I was approached by DC to take over Steel, after Dwayne McDuffie turned the assignment down, because, as I was told, the editor wanted a fresh take on the series and, by inference, a perhaps more authentic urban (née black) voice. I wasn’t all that concerned that Louise Simonson’s Steel was in any way inauthentic, and my Steel wasn’t any “blacker” than hers. John Henry Irons was an egghead. It would be wrong for him to suddenly start talking like Sam “Snap” Wilson or Luke Cage. The whole race thing didn’t interest me nearly as much as the idea of doing a kind of Life of Brian take on Superman, creating a wicked satire of the superhero genre. Steel was a dysfunctional Superman living in a dysfunctional Metropolis (Jersey City), facing a warped, dysfunctional Lex Luthor (Irons’ boss, Dr. Villain—“it’s WILL-hayne. It’s French.”), courting a dysfunctional Lois Lane (Dr. Amanda Quick, Irons’ love interest), and dealing with a dysfunctional Jimmy Olsen (Irons’ niece, Natasha).
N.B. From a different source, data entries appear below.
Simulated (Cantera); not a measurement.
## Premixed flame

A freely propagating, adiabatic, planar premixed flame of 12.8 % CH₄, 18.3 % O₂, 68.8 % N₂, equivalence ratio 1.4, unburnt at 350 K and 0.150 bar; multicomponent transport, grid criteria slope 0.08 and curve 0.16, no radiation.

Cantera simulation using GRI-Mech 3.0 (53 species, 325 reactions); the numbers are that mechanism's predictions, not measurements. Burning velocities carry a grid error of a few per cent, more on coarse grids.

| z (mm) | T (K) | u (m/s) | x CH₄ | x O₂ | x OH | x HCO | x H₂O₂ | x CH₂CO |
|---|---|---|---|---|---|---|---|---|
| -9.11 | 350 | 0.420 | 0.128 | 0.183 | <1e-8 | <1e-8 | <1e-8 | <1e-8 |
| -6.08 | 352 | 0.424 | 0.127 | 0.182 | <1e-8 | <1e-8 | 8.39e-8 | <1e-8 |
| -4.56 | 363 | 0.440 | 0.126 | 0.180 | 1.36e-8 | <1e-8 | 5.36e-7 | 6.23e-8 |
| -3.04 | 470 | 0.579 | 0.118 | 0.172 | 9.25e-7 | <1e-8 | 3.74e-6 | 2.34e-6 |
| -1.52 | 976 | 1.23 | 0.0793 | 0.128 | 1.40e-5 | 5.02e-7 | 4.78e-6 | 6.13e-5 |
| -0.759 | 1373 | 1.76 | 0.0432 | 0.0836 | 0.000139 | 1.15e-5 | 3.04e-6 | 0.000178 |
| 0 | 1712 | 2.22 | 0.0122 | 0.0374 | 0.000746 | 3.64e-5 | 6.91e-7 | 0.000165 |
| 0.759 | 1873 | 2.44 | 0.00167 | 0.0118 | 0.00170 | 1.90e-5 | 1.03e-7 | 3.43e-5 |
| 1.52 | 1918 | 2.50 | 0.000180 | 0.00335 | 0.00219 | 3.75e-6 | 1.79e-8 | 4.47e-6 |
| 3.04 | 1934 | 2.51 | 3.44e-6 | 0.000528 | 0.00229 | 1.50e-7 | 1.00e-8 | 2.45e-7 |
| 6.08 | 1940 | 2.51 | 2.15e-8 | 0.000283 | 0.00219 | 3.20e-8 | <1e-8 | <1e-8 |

Click To EnlargeDenys decided, without my input, to

base his interpretation of Irons on Dwayne McDuffie. Once I saw the images, I instantly knew who Irons was. He was Dwayne. Perhaps a little stiffer than Dwayne, but hand to God I was writing Dwayne McDuffie and Denys was drawing him. Steel was a book virtually everyone at DC ignored, not because he was black but because he wasn’t selling. Denys and I got away with unfathomable things in that book which, month after month, took sharp aim not only at the superhero genre but, frankly, at the fans themselves. Almost nobody noticed—not the company, not the fans. It was Steel. Who cares.

But I do think, post-Milestone, the industry began seeing more things in terms of race. Between Steel and Black Panther, I somehow transitioned from being a writer to being a black writer. Steel was, I believe, the first time a company had approached me for the specific stated purpose of hiring a “black" writer. I failed miserably at that task. My Steel was certainly no blacker than Louise’s, but the perception was such because of my ethnicity.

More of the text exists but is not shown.